The function of advertising is to market products and services to potential buyers in an effective and persuasive manner.

The goal of advertising is to develop awareness and recall of a product or service, and/or to build a distinctive corporate image for an advertiser.
 
The seller determines what is to be advertised. The medium (WRITERS' Journal) carries the message about the product or service to the attention of potential buyers.

Though there is no question that online searches are becoming more popular among consumers, what exactly triggers those consumers to search online? In a recent analysis of BIGresearch’s Simultaneous Media Survey (SIMM 9) conducted for the Retail Advertising and Marketing Association (RAMA), consumers say they take cues from traditional advertising to determine when and where to search for merchandise online.

Consumers said that they were most motivated to begin an online search after viewing advertisements in magazines (47.2%), newspapers (42.3%), on TV (42.8%) and from reading articles (43.7%).

From minonline.com
Magazine Ads More Effective Than Internet Ads

Thursday, April 2, 2009

According to a new study by McPheters & Company, conducted in tandem with Condé Nast and CBS Vision, TV and magazine ads are far more effective in delivering ROI and consumer recall than Internet ads. This lends further fuel to the notion that TV, and especially magazines, as advertising platforms should not be counted out by marketers in favor of the hotter digital realm. To provide comparable measures of ad effectiveness across multiple media, the study examined 30-second TV ads, full-page four-color magazine ads and Internet ads in standard sizes.

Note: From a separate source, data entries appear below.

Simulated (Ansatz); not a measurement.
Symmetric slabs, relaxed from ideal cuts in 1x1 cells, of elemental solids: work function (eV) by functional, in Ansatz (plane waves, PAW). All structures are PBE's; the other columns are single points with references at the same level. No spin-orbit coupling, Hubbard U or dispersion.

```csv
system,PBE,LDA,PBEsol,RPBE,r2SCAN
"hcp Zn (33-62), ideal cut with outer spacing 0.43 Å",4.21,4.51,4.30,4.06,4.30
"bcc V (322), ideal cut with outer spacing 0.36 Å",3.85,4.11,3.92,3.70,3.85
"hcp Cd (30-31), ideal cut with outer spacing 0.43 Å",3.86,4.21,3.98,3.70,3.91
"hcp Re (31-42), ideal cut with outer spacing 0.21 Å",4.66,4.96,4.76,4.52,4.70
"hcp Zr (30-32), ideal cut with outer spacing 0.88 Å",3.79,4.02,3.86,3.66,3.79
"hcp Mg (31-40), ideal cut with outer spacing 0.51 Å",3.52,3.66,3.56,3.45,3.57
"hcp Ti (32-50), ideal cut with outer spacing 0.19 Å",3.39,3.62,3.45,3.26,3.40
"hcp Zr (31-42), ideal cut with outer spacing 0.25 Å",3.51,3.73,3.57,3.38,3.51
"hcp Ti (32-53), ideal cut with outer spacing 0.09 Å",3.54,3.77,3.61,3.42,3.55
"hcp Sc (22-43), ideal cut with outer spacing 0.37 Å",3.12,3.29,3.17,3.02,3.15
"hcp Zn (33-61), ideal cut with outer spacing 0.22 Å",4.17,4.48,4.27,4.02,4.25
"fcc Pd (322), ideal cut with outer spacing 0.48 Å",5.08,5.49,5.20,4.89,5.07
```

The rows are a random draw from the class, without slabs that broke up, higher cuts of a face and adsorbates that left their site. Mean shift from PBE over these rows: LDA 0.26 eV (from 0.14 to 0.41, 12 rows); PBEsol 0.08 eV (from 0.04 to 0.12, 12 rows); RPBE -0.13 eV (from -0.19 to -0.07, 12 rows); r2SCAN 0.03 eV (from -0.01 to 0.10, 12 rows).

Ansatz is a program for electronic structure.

Among the major findings were:
·  Within a half hour, magazines effectively delivered more than twice the number of ad impressions as TV and more than 6 times those delivered online;
·  Though TV doesn't deliver as many ads per half hour as do magazines, net recall of TV ads was almost twice that of magazine ads; magazines in turn had ad recall almost three times that of Internet banner ads;
·  Among Web users, 63% of banner ads were not seen. Respondents' eyes passed over 37% of the Internet ads and stopped on slightly less than a third;
·  For Internet ads, almost all net recall could be attributed to ads that were seen.

"Because different media deliver ad impressions at vastly different rates, this study provides clear evidence that time spent with a media does not translate into value for advertisers," said Condé Nast SVP of research Scott McDonald in a statement announcing the results of the study. "It also indicates that magazine advertising is undervalued relative to its effectiveness."